Add the WebSocket protocol to WE apps

[quote=169331:@olivier vidal]Currently, the browser sends regularly a request to the server to see if there is anything to recover. It’s expensive. “502 bad gateway” errors also regularly appear in the browser console. (Even if it has no impact, it worries customers).

[/quote]

The “502 Bad Gateway” error is not a Xojo/browser error - it’s returned by a proxy or load balancer. It means that for whatever reason the underlying Xojo app did not respond within its timeout period. Depending on what you are using to proxy you may need to adjust the time out. It’s possible this happens in CGI mode as well as Apache does have a CGI time out as well.

Also keep in mind that regardless of traditional HTTP or WS if the Xojo app is busy doing something then its not responding to your request. The key is to run more apps behind a balancer, not tweak the specifics of the protocol. The other key is to keep long running tasks out of your web app. Delegate to an accessory console app or run a background queue, etc.

In high usage environments you want your web app only responding to requests, not performing any long running tasks.

WS will help with the chatter though and make the app generally more responsive - especially on mobile - assuming the app CAN respond because its not busy with other users/tasks.

Thank you Phillip!

Yes I know. But usually people use the CGI app or behind a proxy. So it happens often. The customer sees it. And he sees that it does not happen with other solutions (WebSockets).I do not know whether we can put a huge timeout without consequences.

It would still be good to best optimize the framework before asking users to build a gas plant. After that, indeed, we can use external tools.

Notwithstanding, many people will be surprised to realize that a Xojo web app can only manage a few users (in a fairly intensive application). And that if they want to manage more, they need to set up a system (load balancing, helper apps…) which will be ultimately more complex as a node.js.
On the contrary, usually people come here for simplicity without high cost

Node.js has similar issues - if you make your Node app as chatty as a Xojo app and do long running tasks you will run into similar limitations.

I know that you are right and that these tools (load balancing, helper apps …) help enormously. But I think Xojo can already improve the availability of its product.
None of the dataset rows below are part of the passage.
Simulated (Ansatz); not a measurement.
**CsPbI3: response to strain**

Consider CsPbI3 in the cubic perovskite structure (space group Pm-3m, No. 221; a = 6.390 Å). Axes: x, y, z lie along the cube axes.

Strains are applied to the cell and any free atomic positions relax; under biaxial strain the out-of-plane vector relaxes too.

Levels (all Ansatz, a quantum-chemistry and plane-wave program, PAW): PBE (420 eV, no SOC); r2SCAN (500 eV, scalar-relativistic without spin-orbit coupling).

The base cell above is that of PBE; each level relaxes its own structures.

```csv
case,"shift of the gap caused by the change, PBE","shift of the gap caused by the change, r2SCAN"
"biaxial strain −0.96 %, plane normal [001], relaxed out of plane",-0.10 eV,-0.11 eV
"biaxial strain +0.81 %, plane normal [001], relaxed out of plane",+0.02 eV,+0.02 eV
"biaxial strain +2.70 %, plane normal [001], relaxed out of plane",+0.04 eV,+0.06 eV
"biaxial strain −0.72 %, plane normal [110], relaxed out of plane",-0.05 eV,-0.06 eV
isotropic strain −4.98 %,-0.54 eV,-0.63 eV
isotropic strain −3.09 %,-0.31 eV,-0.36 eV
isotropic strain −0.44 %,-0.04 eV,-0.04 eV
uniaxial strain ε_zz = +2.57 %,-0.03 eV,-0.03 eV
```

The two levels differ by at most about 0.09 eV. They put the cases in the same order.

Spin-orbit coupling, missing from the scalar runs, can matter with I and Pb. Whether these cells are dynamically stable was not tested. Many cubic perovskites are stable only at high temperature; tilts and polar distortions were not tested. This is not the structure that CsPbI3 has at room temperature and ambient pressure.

Imagine a restaurant with 10 bartenders. Without WebSockets, there will be many requests to the server, even if there is only one or two bartenders who record an invoice at the same time. There will also probably many threads working on receiving requests on the server.

Yes I understand your point - and you are right - Xojo could do better here.

However they are currently limited because a Xojo app is only single core aware. That means they literally can only process one request at a time. Does not matter if it comes over HTTP or WS if that request takes 5 seconds to process thats 5 seconds you aren’t responding to someone else. Hence the gateway timeout.

There are performance implications of turning up the timeout. However if your responses are typically fast then you will never hit the time out. The timeout is being hit because either you have too many users on that process or you have long running tasks clogging the system.

Node is also only single core aware but they have a technology that allows it to spin up sub-processes and communicate/balance between them. It would be nice if Xojo could load balance itself. A built in controller that merely passes requests back/forth to sub-processes that do all the work.

You sure about that? From what I could see, where Xojo can handle 10 users Node.js can handle a hundred. and easily. It’s very impressive. Friends use it and they increase the number of users without the need for load balancing, helper apps, etc.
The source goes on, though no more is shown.